Kondo-lattice theory of anisotropic singlet superconductivity

TL;DR

This paper develops a Kondo-lattice theoretical framework to explain the coexistence of superconductivity, spin density waves, and lattice distortions in under-doped cuprates, linking microscopic interactions to observed phenomena.

Contribution

It introduces a novel theoretical approach connecting Kondo physics with anisotropic singlet superconductivity and complex ordering phenomena in cuprates.

Findings

Superconductivity can coexist with SDW due to reduced Kondo quenching.

Electron-phonon interactions modulate superexchange, facilitating coexistence.

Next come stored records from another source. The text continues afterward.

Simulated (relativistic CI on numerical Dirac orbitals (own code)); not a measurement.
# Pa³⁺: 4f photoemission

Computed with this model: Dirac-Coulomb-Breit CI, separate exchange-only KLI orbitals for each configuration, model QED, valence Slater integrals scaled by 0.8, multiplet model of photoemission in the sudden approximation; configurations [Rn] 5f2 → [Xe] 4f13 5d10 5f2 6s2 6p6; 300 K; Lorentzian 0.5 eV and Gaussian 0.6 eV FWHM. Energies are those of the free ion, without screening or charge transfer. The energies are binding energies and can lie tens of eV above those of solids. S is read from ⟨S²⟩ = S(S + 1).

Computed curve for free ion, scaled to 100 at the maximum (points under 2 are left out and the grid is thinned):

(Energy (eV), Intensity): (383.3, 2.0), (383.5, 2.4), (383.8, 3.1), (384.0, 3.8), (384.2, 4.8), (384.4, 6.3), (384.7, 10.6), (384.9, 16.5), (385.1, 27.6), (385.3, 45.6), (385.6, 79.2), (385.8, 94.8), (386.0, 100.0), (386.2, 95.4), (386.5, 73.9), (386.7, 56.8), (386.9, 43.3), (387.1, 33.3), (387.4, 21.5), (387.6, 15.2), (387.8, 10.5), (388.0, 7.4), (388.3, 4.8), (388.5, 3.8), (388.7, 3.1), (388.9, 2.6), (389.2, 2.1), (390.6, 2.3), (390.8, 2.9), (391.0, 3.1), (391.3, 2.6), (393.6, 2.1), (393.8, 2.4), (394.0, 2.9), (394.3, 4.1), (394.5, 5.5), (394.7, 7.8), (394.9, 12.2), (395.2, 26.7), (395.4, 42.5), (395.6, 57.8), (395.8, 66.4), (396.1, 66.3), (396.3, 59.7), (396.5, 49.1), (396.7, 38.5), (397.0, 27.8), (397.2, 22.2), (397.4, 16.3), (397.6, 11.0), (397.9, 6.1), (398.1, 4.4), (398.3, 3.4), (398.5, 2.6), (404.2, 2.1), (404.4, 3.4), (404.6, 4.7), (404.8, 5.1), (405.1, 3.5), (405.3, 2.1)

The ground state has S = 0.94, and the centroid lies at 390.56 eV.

The model explains checkerboard patterns and pseudogaps in under-doped cuprates.

Abstract

Kondo-lattice theory for the t-J model and a phenomenological theory based on it are developed to study superconductivity in the vicinity of the Mott metal-insulator transition. Since the quenching of magnetic moments by single-site quantum spin fluctuations or the Kondo effect is reduced by the opening of a superconducting gap, spin density wave (SDW) can appear in a superconducting state and the Knight shift can deviate from the Yosida function to be small. The electron-phonon interaction, which arises from the modulation of the superexchange interaction by phonons, is crucial in the coexistence of superconductivity and SDW. It is proposed that the coexistence of superconductivity, a double-Q SDW, a double-Q lattice distortion, and a double-Q charge density wave induced by the SDW rather than the lattice distortion, is responsible for the checkerboard structure and the zero-temperature pseudo-gap observed in under-doped cuprate superconductors.